It was a small town with 3 gates, the 3 main streets (Trimgate, Watergate and Dublingate) meeting in the market place, and the whole surrounded by walls. The watergate was on the south of the Poolboy Bridge over the Blackwater, ther Trimgate was on the spot opposite the Community Centre and the Dublin Gate was at the end of Ludlow St. Off the main streets were the tiny lanes stretching to the walls, some of which still survive. These were New Cornmarket, Tuberaurem (which contained the town’s water supply), Old Cornmarket, Bakery Lane and Metges Lane. In the Market Square was the Market Cross.
The town got a Portreeve or chief citizen from its charter, also twelve burgesses and the privilege of sending two members to parliament. It got walls, quarterly markets and had the monastery just outside its walls to do duty as the parish church. This had a statue of the Blessed Virgin to which pilgrims came in abundance during the Middle Ages attracted by stories of miracles worked in its presence. The town had three gates leading to three streets which met at the Market Square.
The descendants of the first settlers and those who became part of the town life from the surrounding countryside populated and ran the town until uprooted after 1654 by the Cromwellian upheaval. From 1661 only Protestants appeared in the Corporation and the new lords of the countryside were the Prestons who had replaced the Angulos now the Nangles, barons since the conquest. Through marriage the Prestons became Ludlows and left their estate to the Russells, Dukes of Bedford, in 1830. They were bought out by the Land Act of 1903. Some civil servants acquired the monastic lands on lease after 1539. In 1615 they fell into the hands of Sir Roger Jones, whose descendants, the Earls of Essex, still possess some ground rents in the town. We now have Nangle Crescent off the Windtown Road, Preston Place off Trimgate Street, the Russell Restaurant in Ludlow Street and Bedford Place.
During the 1700s Catholics grew in number and in proportion to the Protestant population so that when representative town government was created in 1840, they dominated town life. The old parish church of the abbey was demolished by 1700 when its stones were used to build a cavalry barracks. The present Catholic church was built in 1836 -1839 replacing the temporary and modest structures used when the Penal Laws were relaxed.
The 1800s saw the tragedy of the Famine, the rise and fall of industry, the building of the Workhouse, the coming of the railway and the investment in water supply, sewage disposal and building. By the 1900s this made for a drab if healthy town of about four thousand inhabitants.

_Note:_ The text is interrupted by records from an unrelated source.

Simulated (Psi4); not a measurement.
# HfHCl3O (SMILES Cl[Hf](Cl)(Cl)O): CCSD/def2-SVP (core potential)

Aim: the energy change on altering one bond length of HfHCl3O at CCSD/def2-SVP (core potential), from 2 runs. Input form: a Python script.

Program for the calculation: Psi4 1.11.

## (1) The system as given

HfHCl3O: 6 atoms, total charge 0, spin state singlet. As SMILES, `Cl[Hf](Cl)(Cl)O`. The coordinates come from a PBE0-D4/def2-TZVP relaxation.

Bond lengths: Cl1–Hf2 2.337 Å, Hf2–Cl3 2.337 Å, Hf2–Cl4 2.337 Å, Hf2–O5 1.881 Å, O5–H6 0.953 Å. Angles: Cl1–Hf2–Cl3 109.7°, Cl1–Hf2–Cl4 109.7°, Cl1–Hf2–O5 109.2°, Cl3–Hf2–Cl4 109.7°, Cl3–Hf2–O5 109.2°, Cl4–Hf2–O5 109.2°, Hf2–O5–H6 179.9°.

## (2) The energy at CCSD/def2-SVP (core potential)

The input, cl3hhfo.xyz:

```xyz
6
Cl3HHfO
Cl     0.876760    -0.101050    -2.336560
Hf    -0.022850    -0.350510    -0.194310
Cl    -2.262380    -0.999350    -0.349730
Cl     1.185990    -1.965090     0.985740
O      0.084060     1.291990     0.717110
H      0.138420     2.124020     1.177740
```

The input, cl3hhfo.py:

In the 1900s new county buildings were built in 1912 and Navan became the county town replacing Trim. In the 1930’s and 1940’s it became the major furniture manufacturing town in Ireland and a major carpet centre as well. In the 1960s census reports show the population remaining static but that was because the urban boundary was completely out of date. If you include the environs of Navan, this will give you a better indication of the rise in the population. By 1980 the population of Navan was 13,000 compared with 4,000 in the mid 1960’s. In 2013 it is over 25,000.One of the main features which shaped the urban life of Navan in the 1970 was Tara Mines now Boliden. This was the discovery of the largest lead and zinc deposits in Europe. In the 1970’s the Navan Shopping Centre shifted the urban centre for the first and only time since the 1100’s from the Market Square which had up to then been the heart of the town.